Case Name: Stanley J. RANQUIST, dba Mobile Sheet Metal Company, Plaintiff and Appellant, v. BECHTEL CORPORATION, a corporation, Dorland Construction Company, a corporation, and Elwood C. Dorland, as an individual and as an agent, Defendants and Respondents
Court: Utah Supreme Court
Jurisdiction: Utah
Decision Date: 1968-03-18
Citations: 20 Utah 2d 381
Docket Number: No. 11049
Parties: Stanley J. RANQUIST, dba Mobile Sheet Metal Company, Plaintiff and Appellant, v. BECHTEL CORPORATION, a corporation, Dorland Construction Company, a corporation, and Elwood C. Dorland, as an individual and as an agent, Defendants and Respondents.
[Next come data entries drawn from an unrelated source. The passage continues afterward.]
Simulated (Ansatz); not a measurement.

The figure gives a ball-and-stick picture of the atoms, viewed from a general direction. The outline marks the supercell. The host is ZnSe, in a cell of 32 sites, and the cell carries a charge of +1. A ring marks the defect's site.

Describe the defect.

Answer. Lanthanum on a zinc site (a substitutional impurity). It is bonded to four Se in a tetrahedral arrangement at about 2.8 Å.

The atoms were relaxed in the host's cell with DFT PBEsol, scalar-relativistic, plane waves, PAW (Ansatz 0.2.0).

Judges: CROCKETT, C. J., and CALLISTER, TUCKETT and ELLETT, JJ., concur.
Reporter: Utah Reports, Second Series
Volume: 20
Pages: 381–383

Head Matter:
438 P.2d 701
Stanley J. RANQUIST, dba Mobile Sheet Metal Company, Plaintiff and Appellant, v. BECHTEL CORPORATION, a corporation, Dorland Construction Company, a corporation, and Elwood C. Dorland, as an individual and as an agent, Defendants and Respondents.
No. 11049.
Supreme Court of Utah.
March 18, 1968.
Stanley J. Ranquist, pro se.
F. Robert Bayle and Wallace R. Lauch-nor of Bayle, Hurd & Lauchnor, Salt Lake City, for defendants and respondents.

Opinion:
HENRIOD, Justice:
Appeal from a no cause of action judgment. Affirmed. Costs to Bechtel.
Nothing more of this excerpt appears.